Firs a clarification about the title. Most people know who Einstein or Galois are, but maybe not so many will know Margalef. He is an Spanish ecologist who begun his career as a self educated amateur and ended up with a tenure. I choose him because I needed a somewhat Spanish equivalent of the other two personalities.
All those people share a common point. They were brilliant scientifcs (Einstein and Galois simply top notch genius) who did at least part of it´s work outside academia.
The posts, as some can have supposed, is related to the famous "new Einstein" issue initiated by Lee Smollin. For those who don't know this affair simply to say that Lee Smollin published an article entitled "why no new Einstein" where he asked for somewhat who would revolutionize the nowadays physic in a similar way to what Einstein did in its time. Smollin was particularly interested in the philosophical nature of the Einstein contributions.
Well, I think that Einstein had a great intuition and that he presented his ideas in a very elegant way. But I don't think that to consider them Philosophy would make them any justice.
Possibly most interesting was his other consideration about Einstein. He did part of his work (the work in his "anni mirabilis") outside academy, you know, when he was in the patent office. In this respect Einstein was not alone. Before him many well known names had a similar role. Galois never had an academic position (possibly because he was killed before his work was broadly known). Lagrange was a self educated guy. Faraday made significant contributions to physics without a formal academic formation. The list is long and includes a large amount of well known scientifics in the ninety century. Also in the twenty century there are some names beyond Einstein (I am not totally sure but I guess that Banach was one of them).
But the truth is hat nowadays seemingly there are not too many examples (if any) of them. Maybe Perelman is the nearest example. He proved the Poincares conjecture which deserved him the corresponding Claymath prize. Also he was honoured with Fields medal, but he rejected it. He declined his academic position and now works in his home (or his mother home). But it is not the exact situation because as fr as I know he , until them, has followed a conventional way in academy.
Well, Smollin stated that he expected that the revolution of physic would come from out of the academy and was very interested in searching the "new Einstein".
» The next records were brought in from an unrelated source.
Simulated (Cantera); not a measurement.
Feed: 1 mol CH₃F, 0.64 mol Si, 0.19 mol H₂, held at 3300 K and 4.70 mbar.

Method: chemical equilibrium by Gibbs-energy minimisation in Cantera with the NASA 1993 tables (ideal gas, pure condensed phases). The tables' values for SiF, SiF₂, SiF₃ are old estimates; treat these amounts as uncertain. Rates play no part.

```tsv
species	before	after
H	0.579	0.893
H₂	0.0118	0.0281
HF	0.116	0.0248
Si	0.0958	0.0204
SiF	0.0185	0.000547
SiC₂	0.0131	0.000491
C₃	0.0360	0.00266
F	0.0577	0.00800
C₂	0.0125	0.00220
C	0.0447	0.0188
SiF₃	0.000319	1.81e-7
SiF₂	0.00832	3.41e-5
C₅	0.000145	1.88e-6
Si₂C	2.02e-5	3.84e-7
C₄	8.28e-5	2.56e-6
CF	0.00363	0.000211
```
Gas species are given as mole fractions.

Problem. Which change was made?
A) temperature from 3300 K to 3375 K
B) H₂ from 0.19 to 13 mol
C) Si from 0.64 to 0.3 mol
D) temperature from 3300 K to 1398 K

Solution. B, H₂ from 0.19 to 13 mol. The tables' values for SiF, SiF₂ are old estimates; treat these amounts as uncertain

I will say some comments about this particular. There is a difference between Einstein and previous times to nowadays. The scientific knowledge has growth a lot and it is necessary much more time to get the right preparation to be in conditions to publish important and revolutionary things. For example the gap between graduate studies and cutting edge physics is a lot greater now that in Einstein times (I would say that in Einstein times were around two or three years and now is 40 years). that means that an intelligent guy who has ended his undergraduate studies in physics and elaborates creatively with them has very few possibilities to create something valuable.
Another aspect is that in Einstein times there were no computers (nor financial markets). It is very easy that the "should be new Einstein" would end programming in an anonymous software company or doing "econophysic" in the financial markets.
I would add other thing. The goodbeeing state doesn't aim people to make a big effort to make big contributions that would give them fame, and, consequently money if they can live reasonably well without them. Anyone with the intelligent to be a "should be Einstein" surely knows hot to make some money without too much effort so creating something terribly special that would make him famous is not a priority.
Said that, is impossible a "new Einstein"?. I totally agree with Lubos that the most probable place to find him is inside academy. I totally recommend to anyone interested in purchasing a research position to care his expedient and all that. Certainly academy has is dark points (Lubos apparently is out of it because he doesn't like them) but it is not that bad.
Still there is a point about the new Einstein issue that is interesting. To become famous and doing great contributions being inside academy is "easy" (haha). But if you are a real genius it is possible that you would think precisely that, that is too easy and that the good point is to do your great work outside academy. Only the "minor minds" need to depend on good teachers and all the facilities that a first class university offers. Certainly it sound more "fashion", but I wouldn't recommend none to do that way.
And no, I am not at all trying to, subtlety, qualify myself as a "new Einstein" candidate. The main point of this post is to clarify th issue of the gap between undergraduate (or graduate, I always get lost with the correspondence between the Spanish word "licenciatura" and the corresponding English equivalent)and the cutting edge physic. If someone dreams about doing valuable work outside academy after finishing his studies he would be aware that he would need at least five years of intensive study to become near the frontier of knowledge. He would consider seriously if his economic/personal positions would allow him to do that, specially in this incoming years of economic crisis. I think that in that sense the claims of Smollin, and in fact not inly him, are dangerous because in a certain sense they make look glamorous a path that is mainly destined to fail.